A newly declassified report obtained by Fairfax Media reveals Australia’s role in the 2003 invasion of Iraq was undertaken solely to enhance our alliance with the US. David Wroe investigates.
Saddam Hussein and his depraved sons still had six hours and 41 minutes to meet US President Bush’s ultimatum to leave Iraq when Australian SAS soldiers slipped through a breach in the mud berm along the Jordanian border and entered Hussein’s country.
When they set foot into Iraq ahead of the March 20 deadline, their mission was to find and seize the Scud missile sites from which the coalition feared Saddam might launch weapons of mass destruction at Israel to drag it into the conflict and provoke a backlash from other Arab countries. For such an important task – especially as weapons of mass destruction were the chief stated reason for the invasion – there was strangely “a near total lack of hard data on the number and location of Iraq’s launchers”, Palazzo wrote. “The concern over the possibility of a launch was not matched by a timely US intelligence effort to identify probable launch sites or hiding points.”

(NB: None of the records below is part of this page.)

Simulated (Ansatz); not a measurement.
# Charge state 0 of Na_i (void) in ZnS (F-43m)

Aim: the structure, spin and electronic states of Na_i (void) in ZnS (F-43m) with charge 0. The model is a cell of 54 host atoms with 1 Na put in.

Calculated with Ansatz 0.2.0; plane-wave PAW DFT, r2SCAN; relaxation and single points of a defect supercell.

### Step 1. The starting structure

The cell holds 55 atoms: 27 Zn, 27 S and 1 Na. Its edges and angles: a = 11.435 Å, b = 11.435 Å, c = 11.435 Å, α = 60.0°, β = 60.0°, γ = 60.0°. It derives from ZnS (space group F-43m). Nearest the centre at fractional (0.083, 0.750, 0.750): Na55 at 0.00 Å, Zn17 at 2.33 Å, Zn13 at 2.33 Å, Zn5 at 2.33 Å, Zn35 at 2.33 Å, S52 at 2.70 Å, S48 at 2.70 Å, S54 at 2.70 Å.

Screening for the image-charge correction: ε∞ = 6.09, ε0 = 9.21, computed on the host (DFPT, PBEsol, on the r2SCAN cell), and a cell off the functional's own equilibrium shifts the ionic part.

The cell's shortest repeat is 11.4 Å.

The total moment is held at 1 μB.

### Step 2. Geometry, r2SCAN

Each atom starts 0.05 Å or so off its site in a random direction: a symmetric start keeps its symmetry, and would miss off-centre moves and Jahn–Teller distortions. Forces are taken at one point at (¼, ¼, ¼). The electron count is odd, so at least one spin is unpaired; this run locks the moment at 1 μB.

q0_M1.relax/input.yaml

As it turned out, Saddam had no weapons of mass destruction and no Scud launchers at the ready in the western desert. The SAS would ultimately look to do more, asking for their area of operations to be extended – a request also made by the Americans and cautiously approved by Sir Peter – so they could capture Al Asad Air Base, which admittedly was not defended and which Palazzo described as “not an event of great significance”.
“The reality was that in its [area of operations] the squadron was running out of things to do,” he writes.
In all they exchanged fire with the Iraqis up to 24 times over the next 42 days, going on to capture Iraqi regime members escaping Baghdad, clear a cement factory, and call in airstrikes on a radio tower. They would receive a citation for gallantry.
However, Palazzo makes the point that whether the Australians wanted it or not they were being drawn into the US goal of regime change, rendering Howard’s insistence that Australia was only participating in the disarming of the regime academic. A post-war briefing “illustrated the extent to which Australian objectives had become aligned with those of the United States despite government claims to the contrary”.